Christopher Motabogi

JOASA, the federation representing approximately 1300 striking magistrates, is expected to decide this week on the exact dates for a two-day total shutdown by magistrates. The federation’s members have been on a ‘go slow’ for the past three weeks, although reports about the impact of that action remains sketchy. “The burning issue is that nobody really cares about our remuneration. The disparity between the high court and the lower court judiciary is so alarming that it seems as if we are two separate judiciaries.
What we are requesting is a single judiciary where there is uniform remuneration, service benefits and so on,” says Joasa president Nazeem Joemath.
 
At the beginning of the strike the office of the Chief Justice Mogoeng Mogoeng said the striking magistrates would jeopardise the welfare of the very people to whom they are obliged by the constitution to render a service. Initial reports suggested minimal magistrates’ strike success, except at Kimberley and East London. Joemath, however, maintains that 90% of magistrates in the Eastern Cape are on strike, and between 65% and 70% on average in other provinces. Meanwhile, at least 260 000 teachers from the South African Democratic Teachers’ Union (SADTU), went on a go-slow on Tuesday as inland schools re-opened.

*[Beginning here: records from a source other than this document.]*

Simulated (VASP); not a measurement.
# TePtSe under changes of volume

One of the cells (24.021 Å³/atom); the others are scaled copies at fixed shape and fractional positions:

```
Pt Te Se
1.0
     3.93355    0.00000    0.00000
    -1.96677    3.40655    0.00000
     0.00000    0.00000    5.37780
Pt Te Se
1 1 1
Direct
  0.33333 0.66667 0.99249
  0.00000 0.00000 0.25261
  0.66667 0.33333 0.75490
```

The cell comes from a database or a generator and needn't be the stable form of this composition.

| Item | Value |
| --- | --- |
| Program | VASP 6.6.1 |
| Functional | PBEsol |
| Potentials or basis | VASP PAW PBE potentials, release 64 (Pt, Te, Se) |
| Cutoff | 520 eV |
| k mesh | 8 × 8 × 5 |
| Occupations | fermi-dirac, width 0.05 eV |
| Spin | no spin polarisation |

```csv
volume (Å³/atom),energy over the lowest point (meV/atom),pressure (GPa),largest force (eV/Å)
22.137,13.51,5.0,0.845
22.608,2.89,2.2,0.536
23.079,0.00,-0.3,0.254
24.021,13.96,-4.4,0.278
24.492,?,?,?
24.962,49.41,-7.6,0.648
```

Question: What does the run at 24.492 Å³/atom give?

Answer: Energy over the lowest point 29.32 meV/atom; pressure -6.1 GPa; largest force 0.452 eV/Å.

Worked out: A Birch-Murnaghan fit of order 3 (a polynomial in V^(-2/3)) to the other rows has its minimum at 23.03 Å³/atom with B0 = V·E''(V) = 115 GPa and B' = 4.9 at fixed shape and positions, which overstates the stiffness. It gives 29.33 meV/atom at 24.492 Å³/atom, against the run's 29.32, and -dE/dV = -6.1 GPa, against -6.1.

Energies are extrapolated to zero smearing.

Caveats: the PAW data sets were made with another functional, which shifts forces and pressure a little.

SADTU general secretary, Mugwena Maluleke, says the union demands that education minister, Angie Motshekga and her director-general, Bobby Soobrayan, tender their resignation for failing education. “We are only concentrating on teaching learners for the required hours of contact time. And therefore, anything outside contact time, we don’t cooperate, we don’t do it and that is what constitutes our go-slow,” said Maluleke. He says SADTU would continue to mobilise for the removal of both Motshekga and Soobrayan, whom the union accuse of failing leaners and undermining collective bargaining in education.

“This is a continuation of a call that we have made in the last quarter where we have said that collective bargaining is an instrument and a strategy to promote labour peace in education…therefore we don’t need disruptions in education,” said Maluleke.